SQL vs. NoSQL
So what about plain-old SQL RDBMSes? Should they be retired from active service? Are they a relic from an earlier time? Not so fast.
First and foremost, ACID transactions most definitely are required in certain use cases. Databases used by banks and stock markets, for example, always must give correct data. Where money is concerned, guessing is not allowed. It is true that no one really cares if your latest tweet takes a couple minutes to show up in your Twitter feed, but the same cannot be said for a billing system or accounting database.
Another thing in favor of RDBMSes is their use of SQL. It's a common language, and if you need to move from one database to another, you usually can get away with making only minor changes to your application, and it will “just work”. True, it may not be possible in all cases, depending on how you used or abused the SQL queries in your application, but the foundation for moving easily between different SQL databases is there, and the tools and libraries you can use to interact with your data are plentiful and robust. A unified NoSQL standard query language or API will never exist because every NoSQL database is so different.
On the NoSQL side, the only thing in common is that there is nothing in common. Each NoSQL database has its own set of APIs, libraries and preferred languages for interacting with the data they contain. With an RDBMS, it is trivial to get data out in whatever format you need using whatever programming language you like best. Your choice of a NoSQL database might limit you to one or a handful of programming languages and access methods.
Another thing RDBMSes have going for them is the relational model. The R in RDBMS traces its history back to research by E. F. Codd published in the June 1970 issue of Communications of the ACM. Since then, it has been expanded upon, improved and clarified. The relational model for databases is so popular because it is an excellent way to organize information. It maps very well to an enormous variety of real-world data storage needs, and when properly normalized, it is fast and efficient.
In the relational model, data is stored in tables with rows and columns. An address table, for example, might have columns for street name and number, city, postal code, state or province, and country. A name table might have columns for given names, family name, prefixes (Dr, Rev, Ms and so on) and suffixes (Jr, Sr, Esq and so on). Each row in the individual tables would represent an individual address or name.
The relational part (see the What Does Relational Mean in a Relational Database? sidebar) comes into play as you define which addresses relate to which names using a key. A key is a field (the intersection of a row and column) or combination of fields in a single row that is guaranteed to identify uniquely that particular row in the table it is in. For the address table, you might have a column for keys from the name table. You can use this key to look up just those addresses in the address table that “belong” (by virtue of the key) to a certain name in the name table.

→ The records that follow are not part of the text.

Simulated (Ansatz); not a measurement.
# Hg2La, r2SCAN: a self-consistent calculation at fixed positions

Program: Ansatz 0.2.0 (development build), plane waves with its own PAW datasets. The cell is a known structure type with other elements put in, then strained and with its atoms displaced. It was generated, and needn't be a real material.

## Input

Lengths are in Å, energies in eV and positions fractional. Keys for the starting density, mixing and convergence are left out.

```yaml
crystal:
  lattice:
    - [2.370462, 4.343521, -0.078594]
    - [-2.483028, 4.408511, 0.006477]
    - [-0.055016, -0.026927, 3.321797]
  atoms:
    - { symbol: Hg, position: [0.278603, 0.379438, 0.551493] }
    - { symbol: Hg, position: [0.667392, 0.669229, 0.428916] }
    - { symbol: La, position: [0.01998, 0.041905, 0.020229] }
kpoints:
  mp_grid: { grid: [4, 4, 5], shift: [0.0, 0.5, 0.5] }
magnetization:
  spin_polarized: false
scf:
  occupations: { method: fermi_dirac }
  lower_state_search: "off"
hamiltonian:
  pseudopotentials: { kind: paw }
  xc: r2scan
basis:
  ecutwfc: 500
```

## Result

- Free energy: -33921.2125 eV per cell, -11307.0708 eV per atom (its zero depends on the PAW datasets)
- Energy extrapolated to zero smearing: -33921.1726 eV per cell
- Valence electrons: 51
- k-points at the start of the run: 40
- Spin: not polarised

My example is pretty simplistic, but when combined with ACID transactions in an RDBMS, you achieve tremendous power, flexibility and reliability. There is a reason that businesses began using them decades ago and why open-source RDBMSes dominate the Web.
And, what about the Web? The primary argument many people use against RDBMSes is that they “don't scale”, which simply isn't true. It is true that some individual RDBMSes do not scale very well or are harder to scale, but that doesn't mean every RDBMS cannot. RDBMSes are in use at every large company. The largest RDBMS installations routinely handle enormous traffic and petabytes of data.
This scaling myth is perpetuated and given credence every time popular Web sites announce that such-and-such RDBMS doesn't meet their needs, and so they are moving to NoSQL database X. The opinion of some in the RDBMS world is that many of these moves are not so much because the database they were using is deficient in some fundamental way, but because it was being used in a way for which it wasn't designed. To make an analogy, it's like people using flat-head screwdrivers to tighten Phillips-head screws, because it worked well enough to get the job done, but now they've discovered it is better to tighten Phillips screws with an actual Phillips screwdriver, and isn't it wonderful, and we should throw away all flat-head screwdrivers, because their time is past, and Phillips is the future.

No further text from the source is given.